June 20, 1863, [Little Rock] Weekly Arkansas Gazette
The least patriotic, and the most dangerous, sign of the times, is exhibited in the mania which possesses a portion of our people for trafficking with the enemy, which, more than any thing else, nay, more than all other causes combined, panders to the malign spirits of Speculation and Extortion. Fortunate is it for us that the great mass of our people are sufferers and losers by the existing state of affairs; if they were gainers, all true patriots would fervently, and from their hearts, say “Good Lord deliver us,” and the country, from–ourselves; as it is, the good and the patriotic pray–”lead us not into temptation, but deliver us from the evil” of becoming speculators and extortioners, especially on the necessities of the poor, and the families of the absent, patriot, soldier.
Our circumscribed limits compel us to allude only in the briefest manner to the evils of which we have spoken.
Traffickers with the enemy have a direct interest in depreciating the funds of our government at home, for the cheaper they get our funds, the more they make in their exchange for those of the enemy.
Merchandise brought from the enemy’s lines does no good to the people; it meets not their demands and supplies nor their wants; it comes in such small quantities as to make a luxury almost unprocurable in its character; when brought, it is put up at auction, where traitors and weaked-backed patriots vie with each other in showing which attaches the least value to our currency, by giving the most extravagant amounts of it for comparatively nothing.

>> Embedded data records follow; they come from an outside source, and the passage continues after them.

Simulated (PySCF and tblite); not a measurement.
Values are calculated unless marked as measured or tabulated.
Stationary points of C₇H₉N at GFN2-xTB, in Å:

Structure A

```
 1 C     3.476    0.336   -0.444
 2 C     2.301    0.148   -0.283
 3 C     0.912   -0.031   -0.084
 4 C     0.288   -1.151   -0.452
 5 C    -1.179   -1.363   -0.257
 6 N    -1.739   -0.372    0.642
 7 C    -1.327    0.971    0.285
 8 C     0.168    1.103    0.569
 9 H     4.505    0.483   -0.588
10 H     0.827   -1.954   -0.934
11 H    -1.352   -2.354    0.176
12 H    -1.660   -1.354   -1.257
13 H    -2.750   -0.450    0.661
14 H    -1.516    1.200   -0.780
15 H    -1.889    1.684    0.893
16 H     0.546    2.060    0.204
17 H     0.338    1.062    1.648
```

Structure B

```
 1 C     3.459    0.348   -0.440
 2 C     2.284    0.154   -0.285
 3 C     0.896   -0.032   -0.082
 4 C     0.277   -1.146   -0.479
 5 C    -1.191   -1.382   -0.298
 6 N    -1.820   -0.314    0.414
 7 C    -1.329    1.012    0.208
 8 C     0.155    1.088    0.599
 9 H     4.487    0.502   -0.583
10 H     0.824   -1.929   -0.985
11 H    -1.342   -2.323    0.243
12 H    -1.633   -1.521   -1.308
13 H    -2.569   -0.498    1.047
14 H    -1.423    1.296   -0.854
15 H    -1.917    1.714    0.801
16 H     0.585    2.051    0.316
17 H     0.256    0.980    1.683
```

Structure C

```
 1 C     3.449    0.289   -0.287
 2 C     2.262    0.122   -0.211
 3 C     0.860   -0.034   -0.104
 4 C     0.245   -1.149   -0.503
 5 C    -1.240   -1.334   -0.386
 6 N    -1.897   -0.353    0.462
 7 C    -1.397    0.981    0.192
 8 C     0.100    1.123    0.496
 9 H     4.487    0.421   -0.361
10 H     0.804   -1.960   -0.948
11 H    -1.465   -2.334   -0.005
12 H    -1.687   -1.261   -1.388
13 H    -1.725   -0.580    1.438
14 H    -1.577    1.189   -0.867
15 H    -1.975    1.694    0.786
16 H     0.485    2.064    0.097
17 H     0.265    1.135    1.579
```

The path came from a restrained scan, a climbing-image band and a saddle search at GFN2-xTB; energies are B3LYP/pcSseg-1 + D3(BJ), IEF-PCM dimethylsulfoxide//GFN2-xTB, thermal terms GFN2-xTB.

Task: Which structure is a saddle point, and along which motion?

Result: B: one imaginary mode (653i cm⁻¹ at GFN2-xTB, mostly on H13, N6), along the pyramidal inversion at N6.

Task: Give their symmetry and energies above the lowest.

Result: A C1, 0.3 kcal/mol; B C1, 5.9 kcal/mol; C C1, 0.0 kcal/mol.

A farmer or a market man comes to town and finds calicoes, which, ordinarily, sold, in this market, before the war, at 10 to 20 cents, selling from $3 to $5 a yard, and other things in proportion! He buys nothing; for his wife and daughters spin, weave, and make his clothes; he tans the leather and makes his own shoes, and, if necessary, makes himself a cap from the skin of a coon or a fox; but though he buys nothing, he feels justified in putting the prices of horses, cattle, beef, bacon, pork, meal, flour, indeed, of every thing he raises or makes for sale, up to rates corresponding with those for which merchandise sells. The consequence is, extortionate prices; sellers fill their pockets with money; it is extorted from the necessities of the people; and is crushingly oppressive on the poor, especially on those women and children whose natural protectors and supporters are in the army, and defending the country from the enemy.
Trade with the enemy has a demoralising tendency and effect, not only on those engaged in it, but on all within the sphere of their influence. If they make money by the war, it is their interest to oppose all things tending to peace. Besides, its advantages are not mutual–the advantages enure to the enemy–the disadvantages are with, and the burthens upon, our own people. We will not say that all persons who go into the enemy’s lines, and bring out goods, take the oath to support the Lincoln government; but we believe a great majority of them do. The Yankees are not apt to give the monopoly of trade with us to their known enemies–such advantages are more apt to be reserved to themselves or bestowed upon their friends. How many traffickers with the enemy who were our professed friends, when they had to be conscripted, deserted, and are now at Memphis in the Federal detective police, or in other positions where they play the spy and informer on our people?
It needs no argument to prove, to an intelligent mind, that trafficking with the enemy is, of necessity, demoralising in its tendency. Besides the corrupting hope of gain which always accompanies it, their agents, pimps, and spies are admitted among us under its pretexts and pretences. Philip, of Macedon, made it his boast that he could […..] any city whose gates were broad enough to admit a mule laden with gold: In words and practice he was a Yankee.